Thursday, July 15, 2010
2ND ORDER LOW OR HIGH PASS FILTER
Fig. 1 shows a circuit that can be configured as either a high pass or low pass filter depending on which components are populated. The values shown are for a low pass filter with a cut-off frequency of approximately 200HZ.
In the case shown R2 and R3 are set to 8.1K, and C1 and C4 are set to 0.1UFD. The component parts parallel to these are set to parasitic values (not populated) but would be populated for the high pass version and R2, R3, C1, and C4 would not be populated for the high pass configuration.
We can calculate the cut-off frequency value for either the high pass or low pass filter from the equation
Fo = 1 /( 2 * Pi * ( R2 * R3 * C1 * C4 ) ^ 0.5 ) = 196.48 HZ
R2 and R3 are usually set equal to each other and C1 an C4 are usually set equal to each other. We can then simplify the formula to:
Fo = 1 / ( 2 * Pi * R * C)
which we should recognize as the equation for a simple RC filter, but in this case we have a 2nd filter instead of a 1st order filter with the circuit of Fig. 1.

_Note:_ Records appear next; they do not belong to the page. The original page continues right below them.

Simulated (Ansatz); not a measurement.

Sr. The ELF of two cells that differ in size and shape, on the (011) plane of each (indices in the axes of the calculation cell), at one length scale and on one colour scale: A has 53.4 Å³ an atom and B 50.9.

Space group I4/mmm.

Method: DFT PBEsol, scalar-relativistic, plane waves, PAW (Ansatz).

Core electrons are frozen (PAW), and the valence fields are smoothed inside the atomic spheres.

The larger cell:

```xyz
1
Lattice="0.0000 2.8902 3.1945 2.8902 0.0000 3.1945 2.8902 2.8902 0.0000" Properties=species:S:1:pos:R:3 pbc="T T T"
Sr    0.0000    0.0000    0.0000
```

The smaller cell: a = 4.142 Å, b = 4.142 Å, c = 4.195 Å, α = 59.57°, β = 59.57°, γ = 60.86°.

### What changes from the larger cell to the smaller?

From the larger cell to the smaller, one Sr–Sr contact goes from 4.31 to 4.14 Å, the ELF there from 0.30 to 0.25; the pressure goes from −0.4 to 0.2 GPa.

So if you know the frequency cut-off you want you can set the capacitor values and calculate the R values. For example, say you want a cut-off of 500 HZ and you will set the C values to 0.1UFD as before. The R values are then
R = 1 / ( 2 * Pi * Fo * C ) = 3.183 K
Or if we know the R values and the cut-off frequency, we can calculate the capacitor values;
C = 1 / ( 2 * Pi * Fo * R ) = 1.000 * 10^-7
or 0.1UFD.
The circuit in Fig. 1 was simulated with the components shown using +5V and -5V power supplies on a SPICE simulator and verified to have the calculated cut-off frequency.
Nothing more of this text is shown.